Three important mortgage rate shopping tips
You’re smart. You know that rate shopping will get you the best deal. But how do you know that you are doing it correctly and in the most effective way? After all, there are all kinds of sites that tell you that “Lenders are competing for your business, which means you get the most competitive offers,” like Lending Tree, but are they really? You might want to read this article next.
There’s only one tried and true way to get results from rate shopping, and we share it here. It doesn’t have to be time consuming, it doesn’t have to be complicated, you just need to follow this simple process.
1. Quickly figure out the range of offers you might qualify for
An easy way to figure out what you qualify, without compromising your own personal information through spammy sites, is to visit the Consumer Financial Protection Bureau’s (CFPB) amazing interest rate tool.
The reason this is such an amazing place to start is that they have aggregated real data from around the country to come up with rates you can expect to find, based on type of loan, state, and credit score. You can’t get much more customized and accurate than that!
Most other sites that aggregate rates are really just serving up ads from mortgage companies and all of these have in the fine print the words “non-binding” or something equivalent. These are teaser rates, designed to lure you into the process. The mortgage companies that post them have an incentive to make them as unnaturally low as possible – so that you click. Avoid all of those shenanigans but going directly to the CFPB interest rate site.
2. Compile a list of loan officers and get specific information
Once you have an idea of what you qualify for, you aren’t totally beholden to a loan officer to determine your future. Now it’s time to collect enough loan officer’s phone numbers and emails so that you can truly, effectively do rate shopping. You should have at least three loan officers ready to dial, ideally four.
Make sure you have at least one mortgage broker in the mix. Mortgage brokers have access to many different mortgage products, whereas a bank or mortgage banker only has access to a more limited range of products.
Get a complete quote, which consists of the following: type of product (e.g. 30 yr fixed, etc.), interest rate, loan amount, lender fee, appraisal fee. The reason that you want to make sure you collect all of this information is that sometimes a loan officer will only quote a product, interest rate, and loan amount. This leaves off fees, and without fees, you cannot effectively rate shop, simply because you don’t have enough information!
Now, in the case of an adjustable rate mortgage (ARM), you’ll want to make sure you have additional information, including lifetime max interest rate, yearly interest rate caps, index and margin (for more information on these terms, please see this page).

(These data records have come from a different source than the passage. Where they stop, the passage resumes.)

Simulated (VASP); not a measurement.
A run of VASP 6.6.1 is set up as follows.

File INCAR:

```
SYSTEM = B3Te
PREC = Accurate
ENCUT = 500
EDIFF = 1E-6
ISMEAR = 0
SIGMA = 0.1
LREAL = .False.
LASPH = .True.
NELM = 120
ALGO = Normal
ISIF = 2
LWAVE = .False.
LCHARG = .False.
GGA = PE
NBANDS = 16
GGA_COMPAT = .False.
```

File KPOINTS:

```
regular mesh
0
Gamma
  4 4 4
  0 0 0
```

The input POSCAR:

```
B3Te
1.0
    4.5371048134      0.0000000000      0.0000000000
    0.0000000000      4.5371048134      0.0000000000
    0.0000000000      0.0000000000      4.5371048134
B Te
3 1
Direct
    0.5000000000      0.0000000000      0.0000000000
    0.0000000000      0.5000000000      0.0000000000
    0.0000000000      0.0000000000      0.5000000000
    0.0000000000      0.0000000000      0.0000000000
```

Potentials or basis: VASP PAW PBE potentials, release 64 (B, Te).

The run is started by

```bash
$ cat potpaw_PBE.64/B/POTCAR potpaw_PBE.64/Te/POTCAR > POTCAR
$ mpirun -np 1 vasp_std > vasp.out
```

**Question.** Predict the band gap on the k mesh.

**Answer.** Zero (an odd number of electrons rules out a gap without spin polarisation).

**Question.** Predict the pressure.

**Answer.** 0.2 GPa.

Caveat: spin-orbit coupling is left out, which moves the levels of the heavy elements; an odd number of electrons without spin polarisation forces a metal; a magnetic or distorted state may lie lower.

If you have an FHA or a conventional mortgage where you are putting less than 20% down, you’ll also want to ask for what the amount is for your mortgage insurance, as this is yet another fee that you’ll need in order to do effective rate shopping.
3. Compare quotes!
Now, you have real, complete quotes. In order to determine which quote is the best, you’ll want to look at a few factors. First, figure out how long you believe you’ll stay in your new home. The reason this is important is because some offers make more sense the longer you stay in the home, and some make more sense if you are staying in your home a shorter amount of time. Once you determine how long you expect to stay in your home, you’ll want to see which loan is the least expensive for that time frame by adding up all of the costs you will incur during that time frame for each loan.
But, that’s not the only factor!
You’ll want to also look at how much equity you will build with each quote during the timeframe you expect to stay in your home. Most home buyers don’t think too much about equity, but, you’re already interested in rate shopping, which means that you are savvier than most!
Equity is built by the amount of principal that is paid back every month, plus your down payment. Out of each mortgage payment, part of the payment is interest and part is principal. The interest portion just goes to the bank while the principal portion is applied to the amount you owe on the loan. Obviously, the more principal you pay, the more equity you’ll have, which is the portion of your home which is YOURS, not owed to the bank. Confused? Watch this short video on equity to learn more.
So, before you simply rate shop by comparing costs, also sort your options by how much equity you’ll have. After all, equity is part of your net worth. Very important, indeed!